Busy doing nothing
Patrick Skene Catling
How TO BE IDLE by Tom Hodgkinson Hamish Hamilton, £12.99, pp. 286, ISBN 0241142512 £11.99 (plus £2.25 p&p) 0870 800 4848
Tam Hodgkinson is a 21st-century Luddite. He wishes we could smash the principles of capitalist consumerism that enslave most of the population so they can service their debts. In this beguiling book, he persuasively advocates idleness as the way to gain access to the creativity of the subconscious mind, or at least to enjoy a few beers.
Hodgkinson is a dedicated connoisseur of idleness. He is the founder and editor of Idler magazine, which enables him to support himself and his family in Devon. Endorsed by quotations from an interestingly variegat
ed team of believers in the benefits of inactivity, including Dr Johnson, William Blake, Bertrand Russell, G.K. Chesterton, Oscar Wilde, Karl Marx's son-in-law and Jeffrey Bernard, Hodgkinson now summarises his tranquil philosophy. He conducts the reader through a whole day and night, at a chapter an hour, showing that every one of the 24 is ideally suited to doing little more than nothing. He acknowledges, or seems to acknowledge, however, that making the best use of all of them is perfection rarely attained. I myself have spent half a century or so trying to idle and know it is not always easy. Hodgkinson admittedly idles only part-time. Even so, self-employed with a liberal boss, he finds that freedom from 9–to-5 servitude is so inspiring that his occasional, voluntary, independent work is enjoyably fruitful.

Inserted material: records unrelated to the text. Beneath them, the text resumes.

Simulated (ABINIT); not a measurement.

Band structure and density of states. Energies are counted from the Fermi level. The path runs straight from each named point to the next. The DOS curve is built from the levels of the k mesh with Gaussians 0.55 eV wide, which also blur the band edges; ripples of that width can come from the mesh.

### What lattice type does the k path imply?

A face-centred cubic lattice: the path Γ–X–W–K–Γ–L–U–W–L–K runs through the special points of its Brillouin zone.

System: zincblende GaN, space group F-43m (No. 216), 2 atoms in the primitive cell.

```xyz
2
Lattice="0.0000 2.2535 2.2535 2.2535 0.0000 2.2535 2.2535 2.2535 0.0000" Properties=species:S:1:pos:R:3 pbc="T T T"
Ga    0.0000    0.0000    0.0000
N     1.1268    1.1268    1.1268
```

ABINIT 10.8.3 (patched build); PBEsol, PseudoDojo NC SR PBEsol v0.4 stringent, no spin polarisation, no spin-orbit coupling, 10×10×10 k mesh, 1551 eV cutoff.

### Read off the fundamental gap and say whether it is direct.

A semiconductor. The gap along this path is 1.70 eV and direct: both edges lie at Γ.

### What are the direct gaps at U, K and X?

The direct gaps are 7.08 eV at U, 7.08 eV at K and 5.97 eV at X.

Writers and other 'creative artists' sometimes appear to be idle when they are engrossed in the preliminary phase of creation. A wise partner will recognise this process and protect it: 'Hush, dear — Daddy may be thinking.' Hodgkinson quotes Walter Benjamin, 'one of the great literary Euro-slackers', testifying that Beethoven when wandering daily around the ramparts of Vienna, apparently loafing, was actually composing symphonies in his head.
The imagination functions mysteriously, even in sleep. `Kubla Khan came to Coleridge in a dream,' Hodgkinson points out,
as did the tune for 'Yesterday' to Paul McCartney. The idea for Frankenstein revealed itself to the young Mary Shelley in a waking dream; Einstein said that a breakthrough in his theory of relativity had come to him in a dream; Descartes had a dream that set him on the path towards his whole philosophical system (he said it was the most important affair' of his life). Mendeleyev dreamt the Periodic Table after falling asleep at his desk.
Hodgkinson casts his net wide. One of his favourite proponents of leisure, the Chinese–American popular philosopher Lin Yutang, 'tells us that the Chinese scholar Ouyang Hsiu confessed to three "ons" where he did his best writing: "on the pillow, on horseback and on the toilet" ' . What Keats called 'delicious diligent indolence' can be richly productive.
Hodgkinson blames the Puritan ethic and the Industrial Revolution for the regimentation of modern factories, offices and shops, and recommends a further revolution to restore English individuality. In the meantime, 'We need more idler-friendly doctors' to provide excuses for people who feel they must keep their jobs but yearn for relief.
Alarm clocks, he says, should be thrown away. Fishing is 'the idler's sport par excellence'. Long lunches should be followed by long siestas to double the day's potential, providing energy and enthusiasm for long nights of drink and talk. Smoking is spiritually soothing, though perhaps physically destructive.
Liberal wisdom abounds on every page. How To Be Idle may enable you to hear the sound of one hand clapping, in preparation for the everlasting idleness of death.